More strategies for a classroom policy allowing students to retake exams for 100% credit
The decision to allow students to retake exams, in fact, every conversation about the classroom should be motivated by learning. Always remember that.
Lately, I was grappling with the question: "Is a full exam retake necessary and effective for each student whose score is almost perfect?" The question came up because, invariably, every class has those students who earn a 94% but still want to retake the exam and shoot for 100%. I will always allow this, but recently I was wondering if a retake is the best way to earn that extra 6%. I asked myself, "What would help this person increase his or her understanding from nearly perfect to perfect?" For such a student, I think retaking the exam is too mechanical, a trivial item on some checklist to achieve perfection. By contrast, I've heard it said you've never truly mastered something until you can teach it.

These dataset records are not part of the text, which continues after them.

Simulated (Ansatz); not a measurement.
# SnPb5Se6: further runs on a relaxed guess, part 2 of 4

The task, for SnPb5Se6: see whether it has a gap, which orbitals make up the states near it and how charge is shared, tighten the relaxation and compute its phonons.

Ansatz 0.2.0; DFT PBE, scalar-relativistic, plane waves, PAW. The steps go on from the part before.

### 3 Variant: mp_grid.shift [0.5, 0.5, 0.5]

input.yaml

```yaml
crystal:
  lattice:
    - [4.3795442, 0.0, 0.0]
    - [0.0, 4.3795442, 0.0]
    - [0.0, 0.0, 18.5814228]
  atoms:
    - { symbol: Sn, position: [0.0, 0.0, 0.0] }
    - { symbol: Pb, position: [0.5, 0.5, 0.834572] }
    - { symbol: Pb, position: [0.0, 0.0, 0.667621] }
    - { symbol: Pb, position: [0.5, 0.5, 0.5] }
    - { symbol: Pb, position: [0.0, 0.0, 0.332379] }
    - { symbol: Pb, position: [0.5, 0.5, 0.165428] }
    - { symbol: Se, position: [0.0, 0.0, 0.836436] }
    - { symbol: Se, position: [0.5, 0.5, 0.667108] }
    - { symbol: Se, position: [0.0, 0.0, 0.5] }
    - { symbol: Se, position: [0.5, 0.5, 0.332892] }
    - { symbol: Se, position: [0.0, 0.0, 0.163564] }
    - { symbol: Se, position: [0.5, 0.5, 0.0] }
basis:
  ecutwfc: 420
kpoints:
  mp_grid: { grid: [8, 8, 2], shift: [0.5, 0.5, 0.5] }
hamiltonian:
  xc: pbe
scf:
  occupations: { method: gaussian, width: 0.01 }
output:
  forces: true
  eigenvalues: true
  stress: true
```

After my most recent class exam, the distribution of grades looked something like this :
- Perfect scores: 10%
- Imperfect A's: 20%
- B's: 15%
- C's: 30%
- D's and F's: 25%
The day I passed out the scored exams, I pulled the top 30% aside (I had reviewed their exams to verify each had demonstrated an understanding of every concept, even if he or she had made a technical error or two) and I offered a deal: "How would you like to earn 100% without having to retake your exam?" They were all ears. I then explained that before class had started, I had prepared groups and assigned each of them to lead one group in review the exam. By being leaders, I would compensate them with the points needed to have a 100. (I offered extra credit to the few who already had a perfect score.) Furthermore, I told the students they could look over their own exams for five minutes but they could not consult it while they were peer tutoring. I did not want the tutees copying and I wanted the tutors to explain from their understanding alone.
This turned out to be a huge win. The student leaders were proud of their accomplishment and recognition as well as motivated to help others. The students receiving the tutoring loved the focused attention. The students in between were given a homework that they could work on in class, but many of them decided to participate in the tutoring instead. The period was entirely productive. Furthermore, on a more practical note, by giving an alternative to a few students, I cut down on the amount of grading I later had to do after theretake. This strategy is definitely one I will reuse.